Inside Google+: The virtuous circle of data and doing right by users

Key points from a Google+ discussion between Tim O'Reilly and Bradley Horowitz.

Inside Google+ free webcastTim O’Reilly and Google+ VP of Product Bradley Horowitz took a deep dive into Google+ and a host of adjacent topics during a webcast yesterday. A full recording of their conversation is embedded at the end of this post — and it’s well worth watching — but I thought it would be useful to extract and amplify a couple of key points that were made. Horowitz will expand on some of these ideas during his session at next month’s Strata Summit.

Data lock-in and the virtuous circle

Data has supplanted source code as the key to lock-in. This shift was the focus of an interesting exchange between O’Reilly and Horowitz (it begins at the 13:37 mark).

“Clearly, developers and users are betting on Google with the integrity of their data,” Horowitz said. “We’re trying to do right by that opportunity.” Horowitz pointed to the Data Liberation Front as an important part of Google’s approach to data. “We have to allow people with the pull of a handle to up and leave and take that data.”

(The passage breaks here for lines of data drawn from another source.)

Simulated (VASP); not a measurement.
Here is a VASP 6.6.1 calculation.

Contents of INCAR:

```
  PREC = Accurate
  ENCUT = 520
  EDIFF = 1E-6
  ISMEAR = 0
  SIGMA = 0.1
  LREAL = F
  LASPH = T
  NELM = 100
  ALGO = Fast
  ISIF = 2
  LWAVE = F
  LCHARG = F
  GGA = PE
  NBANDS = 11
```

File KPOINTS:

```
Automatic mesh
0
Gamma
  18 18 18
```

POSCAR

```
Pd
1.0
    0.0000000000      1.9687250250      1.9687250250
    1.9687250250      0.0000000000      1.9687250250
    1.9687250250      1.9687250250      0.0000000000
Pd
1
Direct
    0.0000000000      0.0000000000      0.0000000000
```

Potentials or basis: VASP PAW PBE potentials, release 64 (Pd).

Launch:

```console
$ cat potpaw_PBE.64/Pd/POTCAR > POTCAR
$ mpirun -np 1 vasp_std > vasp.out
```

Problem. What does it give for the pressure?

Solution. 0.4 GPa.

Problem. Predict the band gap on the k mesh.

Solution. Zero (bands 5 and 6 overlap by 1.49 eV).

O’Reilly noted that a “virtuous circle” forms when data runs through certain stacks — Apple devices tend to work better with Apple services, Google services operate well with other Google services, and these positive experiences keep users contained within an ecosystem. “The question of consolidation is there,” O’Reilly said. “In that world of consolidated stacks, user freedom may not be about having your own software source code. It’s about being able to get your data somewhere else. That’s the shift we’re in the middle of, with people starting to understand that lock-in really comes from your data more than your source code.”

“That’s the huge leap of faith that we take with the Data Liberation effort,” Horowitz responded. “This is exactly contrary to services that are trying to build roach motels and ant farms. We’re trying to give users choice. They can leave and come back. We want people to use this because we’re offering the best service in the market at any given instant, and not because they’re trapped at Google.”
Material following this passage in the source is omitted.